Manufacturer's Suggested Retail Price (MSRP), also known as "sticker" price, is a recommended selling price that automakers give a new car that is above the invoice price paid by the dealer. It is a price that does not include any options that can be added to a particular car style. When shown as a range, the prices are starting MSRPs, without options, for multiple styles for that model.
This price range reflects the Kelley Blue Book Suggested Retail value for all trim levels, but not necessarily all available options.
The Kelley Blue Book Suggested Retail value represents the amount an auto dealer might ask for a specific vehicle; the actual sale price will vary. A vehicle's popularity, condition, warranty, color and local market conditions are factors involved in determining a final price. The retail value is not a trade-in or private party value.
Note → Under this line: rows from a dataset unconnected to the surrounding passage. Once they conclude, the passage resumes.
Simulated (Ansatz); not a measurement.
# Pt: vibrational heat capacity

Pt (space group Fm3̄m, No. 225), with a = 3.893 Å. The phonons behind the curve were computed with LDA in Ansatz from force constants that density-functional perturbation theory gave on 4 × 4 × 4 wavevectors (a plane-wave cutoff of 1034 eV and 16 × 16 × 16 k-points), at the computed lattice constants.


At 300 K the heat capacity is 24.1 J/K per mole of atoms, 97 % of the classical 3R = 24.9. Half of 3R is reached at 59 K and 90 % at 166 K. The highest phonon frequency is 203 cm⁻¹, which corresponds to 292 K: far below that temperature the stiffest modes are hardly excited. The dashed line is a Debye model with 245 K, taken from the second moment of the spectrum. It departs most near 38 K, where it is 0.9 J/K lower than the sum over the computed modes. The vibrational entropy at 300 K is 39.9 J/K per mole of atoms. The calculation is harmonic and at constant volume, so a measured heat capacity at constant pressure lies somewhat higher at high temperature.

The Suggested Retail value assumes that the vehicle has been fully reconditioned and has a clean title history. The Suggested Retail value also allows for advertising, sales commissions, insurance and other costs of doing business as a dealer. Most vehicles offered at this price have passed an inspection, and some may carry a warranty. Vehicle mileage is assumed to be normal or below normal.
Best Bets get above-average mpg, class-average or better reliability, class-average or better crash-test ratings, and our recommendation.
Expert Reviews 1 of 6
By Jim Flammang
April 15, 2002
Vehicle Overview The best-selling small car in the United States, Hondas popular subcompact earned a redesign for 2001, bringing it closer in appearance to the larger Accord. The exterior and interior dimensions of the two-door coupe and four-door sedan also grew.
Like other small-car manufacturers, Honda will turn to performance this season. A revived version of the performance-focused Civic Si, which cars.com classifies as a sports car, packs a high-output 2.0-liter engine and a close-ratio five-speed-manual transmission. Built at Honda U.K. in Swindon, England, the Si will be a three-door hatchback the only example of that body style to be sold in the United States, at least for now. Honda expects to sell about 12,000 units in the first year.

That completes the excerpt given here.